The bluefin swim close to the shore until they make contact with the pedale net (the tail).  The pedale net does not capture the fish but turns the tuna away from the shore to the sea, as they realize that they are more vulnerable in shallow water and they head for deeper water.   As they travel along the tail net, they encounter the trap.   Both the tail and the trap were originally made of coconut fiber mesh, but are now made of nylon.  The school of tuna then  enters  the first room of the tuna trap, the "camera di levante" ("east room")  and pass through the different "rooms" of the trap,  with its many doors, they move into the "camera grande" ("big room") and from there into another room the "bastardo"  and then into the "bordonaro", thence  into the "camera di ponente"  ("west room") and finally into the "camera della morte" ("death room") from which there is no escape. 
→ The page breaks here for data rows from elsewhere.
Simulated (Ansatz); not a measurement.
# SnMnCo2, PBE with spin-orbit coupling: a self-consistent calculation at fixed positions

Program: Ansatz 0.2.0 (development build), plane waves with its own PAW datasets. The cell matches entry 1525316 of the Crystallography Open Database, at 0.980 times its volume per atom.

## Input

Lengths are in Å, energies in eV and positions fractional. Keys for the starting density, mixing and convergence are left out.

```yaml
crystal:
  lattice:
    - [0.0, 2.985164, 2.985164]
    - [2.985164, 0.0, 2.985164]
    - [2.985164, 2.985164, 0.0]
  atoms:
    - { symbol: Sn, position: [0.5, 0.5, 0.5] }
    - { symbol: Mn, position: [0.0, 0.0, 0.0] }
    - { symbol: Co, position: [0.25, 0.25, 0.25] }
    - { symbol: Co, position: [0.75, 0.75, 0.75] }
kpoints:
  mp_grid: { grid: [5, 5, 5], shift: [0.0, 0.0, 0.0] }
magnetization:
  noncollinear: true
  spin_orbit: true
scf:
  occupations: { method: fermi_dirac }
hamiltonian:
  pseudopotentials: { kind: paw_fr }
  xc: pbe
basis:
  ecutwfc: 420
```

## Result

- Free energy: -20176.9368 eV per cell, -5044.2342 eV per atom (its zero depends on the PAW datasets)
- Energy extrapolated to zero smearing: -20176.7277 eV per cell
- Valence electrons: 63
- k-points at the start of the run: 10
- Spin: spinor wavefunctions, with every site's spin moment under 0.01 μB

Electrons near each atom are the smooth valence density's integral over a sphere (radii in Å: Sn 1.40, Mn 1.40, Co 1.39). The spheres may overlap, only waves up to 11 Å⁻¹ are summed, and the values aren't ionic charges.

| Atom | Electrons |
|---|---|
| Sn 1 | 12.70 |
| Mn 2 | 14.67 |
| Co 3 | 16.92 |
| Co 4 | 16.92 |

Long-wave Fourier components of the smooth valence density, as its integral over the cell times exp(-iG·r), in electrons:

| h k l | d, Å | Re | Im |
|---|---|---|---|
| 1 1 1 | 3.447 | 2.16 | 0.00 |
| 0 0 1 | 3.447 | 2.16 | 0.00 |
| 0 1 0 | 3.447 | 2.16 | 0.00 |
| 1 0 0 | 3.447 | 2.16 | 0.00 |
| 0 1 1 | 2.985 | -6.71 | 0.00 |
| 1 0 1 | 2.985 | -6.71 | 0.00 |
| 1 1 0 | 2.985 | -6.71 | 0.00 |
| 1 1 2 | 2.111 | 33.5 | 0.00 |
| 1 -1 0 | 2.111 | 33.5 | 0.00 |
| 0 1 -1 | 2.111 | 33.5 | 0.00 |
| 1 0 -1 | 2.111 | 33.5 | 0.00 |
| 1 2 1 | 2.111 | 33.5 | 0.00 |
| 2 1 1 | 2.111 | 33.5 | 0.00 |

Some of the practices have changed but the fundamental elements of the mattanza are still followed.  The day of the "mattanza”, the fishermen will gather around the Rais, (the head fisherman) their hats off, and pray together.  At the end of the prayer the Rais, with a loud voice, would say "In nome de Diu, molla!"  ("In God's name, let go!").  This was the signal to open the doors of the net and let the bluefin pass into the death room.  The Rais would then give a second order: "Leva!" ("Rise"!).   At this order all the fishermen ("Tonnarotti") (the name given locally to these fishermen) with shouts, archaic songs, and enthusiastic salacious cries would lift the big net with the strength of their arms. The "Tonnarotti" who are on big boats called "vascelli” and directed by the Rais, start the "mattanza".  The final event in the capture of the tuna in the trap is the harvest, the "mattanza", a word of Spanish origin which means "to kill".  The mattanza takes place in the camera della morte; the room of death.  As the bottom of the net of the camera della morte lifts the tuna to the surface, the frantic fish beat the surface off the sea into white foam with the almost deafening sound of thrashing water made by rapidly vibrating fins and shaking tails.     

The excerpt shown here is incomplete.